Only a few weeks after NATO ended its Kosovo bombing campaign Michael Mandelbaum, a distinguished Fellow of the U.S. Council on Foreign Relations, had already reached the conclusion that politically, the whole operation had been ‘a perfect failure’. Serb treatment of Albanians in Kosovo, he writes, was hardly exemplary before the bombing but, measured by the worst of all human right violations – murder – neither was it exceptionally bad.
Given its source, his essay which appeared in the September/October, 1999 issue of the Council’s journal, Foreign Affairs, is a surprisingly scathing critique of U.S. foreign policy. Mandelbaum’s acute insights, so close in time to the events they describe, confirm much of our subsequent research. The following brief extracts capture the tone of this remarkable and highly recommended essay which can be viewed in full (behind a paywall) at: https://www.foreignaffairs.com/articles/china/1999-09-01/perfect-failure
“Every war has unanticipated consequences, but in this case, virtually all the major political effects were unplanned, unanticipated and unwelcome. Having begun it, Western political leaders declared they were fighting for the sake of the people of the Balkans, who nevertheless emerged from the war considerably worse off than they had been before. The alliance also fought to establish a new principle governing the use of force in the post-Cold War world. But the war set precedents that it would be neither feasible nor desirable to follow. Finally, like all wars this one affected the national countries that waged it. The effects were negative: relationships with two large, important, and troublesome formerly communist countries, Russia and China were set back by the operations in the Balkans…”

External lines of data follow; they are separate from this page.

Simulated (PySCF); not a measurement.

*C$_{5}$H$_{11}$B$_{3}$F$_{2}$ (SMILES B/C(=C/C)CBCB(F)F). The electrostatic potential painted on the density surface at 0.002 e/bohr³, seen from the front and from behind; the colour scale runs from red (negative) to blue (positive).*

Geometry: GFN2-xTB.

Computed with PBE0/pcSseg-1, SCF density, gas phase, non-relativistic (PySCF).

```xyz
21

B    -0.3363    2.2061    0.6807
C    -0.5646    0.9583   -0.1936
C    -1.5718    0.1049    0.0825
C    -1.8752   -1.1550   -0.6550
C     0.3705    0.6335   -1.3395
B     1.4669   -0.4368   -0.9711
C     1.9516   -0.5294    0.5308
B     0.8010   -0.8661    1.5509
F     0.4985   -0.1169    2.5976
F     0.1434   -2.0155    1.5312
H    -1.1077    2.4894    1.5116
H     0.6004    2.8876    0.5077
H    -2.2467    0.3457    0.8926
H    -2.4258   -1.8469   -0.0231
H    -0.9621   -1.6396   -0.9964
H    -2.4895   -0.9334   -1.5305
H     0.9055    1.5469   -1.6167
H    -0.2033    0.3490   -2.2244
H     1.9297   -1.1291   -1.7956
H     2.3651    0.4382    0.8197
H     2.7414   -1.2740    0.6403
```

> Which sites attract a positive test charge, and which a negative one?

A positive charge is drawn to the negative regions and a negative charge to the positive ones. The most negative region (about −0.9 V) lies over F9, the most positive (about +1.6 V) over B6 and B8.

“When the war ended the political question at its heart remained unsettled. That question concerned the proper principle for determining sovereignty.The Albanians had fought for independence based on the right to national self-determination. The Serbs fought to keep Kosovo part of Yugoslavia in the name of inviolability of existing borders. While insisting that Kosovo be granted autonomy, Nato asserted that it must remain part of Yugoslavia. The alliance had therefore intervened in a civil war and defeated one side, but embraced the position of the party it had defeated the issue over which the war had been fought.”
“In Serbia proper the NATO air campaign destroyed much of the infrastructure on which economic life depended….besides harming those whom NATO’s political leaders had proclaimed innocent of the crimes committed in Kosovo- for which they blamed Milosevic not the Serb people – these strikes violated Article 14 of the 1997 Protocol to the 1949 Geneva Convention which bars attacks on “objects indispensable to the survival of the civilian population…”
“…The bombing of Serbia, moreover, continued an ugly pattern that the Clinton administration had followed in Haiti and Iraq, a pattern born of a combination of objection to particular leaders and a reluctance to risk American casualties…if there is a Clinton Doctrine-an innovation by the present administration in the conduct of foreign policy – it is this: punishing the innocent in order to express indignation at the guilty.”